Rae Diamond on the Musicality of Language

by Anca Szilagyi

rae

As we prepare for The Furnace Says Goodnight, Kyle Getz is interviewing Furnace contributors about their past performances. Next up is Rae Diamond! Please join us at Hollow Earth Radio on Friday, December 2 at 8 pm for a special collaborative performance and party. Without further ado:

KG: The sound that accompanied your piece, “Three Songs,” added a new level of depth, such as when you used the phrase “perfection of silence,” while a note played in the background. Can you describe your creative process and how you combine words and sound in your work?

RD: Words, sound and music are intrinsically interrelated in my mind. I explore this inherent interrelation by speaking and singing words slowly and repeatedly until I lose all sense of their meaning. I also consider the roots of words and the sounds of those ancient words-within-the-word. In addition to adding nuances of meaning, roots of words interest me because older languages were overtly musical – lilting with song-like shifts of pitch. The English language has traveled far from its musical roots, and I harbor a deep curiosity about creating a new experience of musicality in our language. I hear this potential as percussive and angular rather than the soothing lullaby quality of Old English. I seek a musical language of matured beauty.

KG: What experience did you want to create for the Furnace audience in person and on the radio with your piece?
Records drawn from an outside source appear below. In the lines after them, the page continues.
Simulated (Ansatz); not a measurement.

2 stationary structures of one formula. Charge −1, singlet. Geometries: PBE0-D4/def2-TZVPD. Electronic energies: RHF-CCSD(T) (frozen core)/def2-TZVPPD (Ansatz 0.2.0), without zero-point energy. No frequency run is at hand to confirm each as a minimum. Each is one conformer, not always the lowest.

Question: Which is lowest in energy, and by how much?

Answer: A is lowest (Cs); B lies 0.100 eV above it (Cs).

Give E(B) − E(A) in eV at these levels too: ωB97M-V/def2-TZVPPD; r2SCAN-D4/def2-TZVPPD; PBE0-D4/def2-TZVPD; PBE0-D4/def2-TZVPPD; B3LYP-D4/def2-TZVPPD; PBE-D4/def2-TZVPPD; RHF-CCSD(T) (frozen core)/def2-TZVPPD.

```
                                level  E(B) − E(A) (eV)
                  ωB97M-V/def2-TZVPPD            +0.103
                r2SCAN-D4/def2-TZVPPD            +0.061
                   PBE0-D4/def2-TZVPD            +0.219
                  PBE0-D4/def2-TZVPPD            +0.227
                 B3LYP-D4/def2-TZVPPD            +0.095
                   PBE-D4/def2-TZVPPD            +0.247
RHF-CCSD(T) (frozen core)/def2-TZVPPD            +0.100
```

RD: I wanted to cast a benevolent spell of understanding over the audience by immersing them in a soundscape that expressed deeper layers of the many strands of thought that interlaced through the essay. I wanted the listeners to be initially surprised and then comforted by the world the words and sounds wove, so that when the piece ended the “normal” world of straight speaking without sonic augmentation would feel strange, like stepping on dry land after spending some hours on a boat.